In Equations (6)–(9), $t_i$ is the actual measured value, $p_i$ is the predicted value, $t$ is the mean of the actual measured value, and $n$ is the total number of data points. In addition, the prediction model was trained with the training data set (80%) and tested with the test data set (20%).

Using the available dataset, the $MAPE$, $RMSE$, $MAE$, and $R^2$ values for the training and test subsets were 11.55%, 2494.3 kWh, 2299.7 kWh, 0.94, and 7.38%, 2732.1 kWh, 2606.5 kWh, 0.96, respectively. The ANN predicted, and actual power generation for the training and test subsets are shown in Figure 3.
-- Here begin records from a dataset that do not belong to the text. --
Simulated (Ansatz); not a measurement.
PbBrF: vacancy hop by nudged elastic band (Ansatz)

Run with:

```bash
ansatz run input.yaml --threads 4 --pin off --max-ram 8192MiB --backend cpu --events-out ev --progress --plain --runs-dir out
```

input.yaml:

The $MAPE$, $RMSE$, $MAE$, and $R^2$ values for the training and test subsets were 7.26%, 1733.8 kWh, 1440.5 kWh, 0.97, and 4.43%, 1773 kWh, 1533 kWh, 0.98, respectively. The TLBO-ANN prediction and actual power generation for the training and test subsets are shown in Figure 4.

The $MAPE$, $RMSE$, $MAE$, and $R^2$ values for the TLBO-ANN hybrid model are 6.71%, 1741.5 kWh, 1458.6 kWh, and 0.97, respectively, while for the ANN model these values are 10.73%, 2542.6 kWh, 2359.8 kWh, and 0.95, respectively. Figure 5 shows the prediction results of real power generation, ANN, and TLBO-ANN models for the whole data set.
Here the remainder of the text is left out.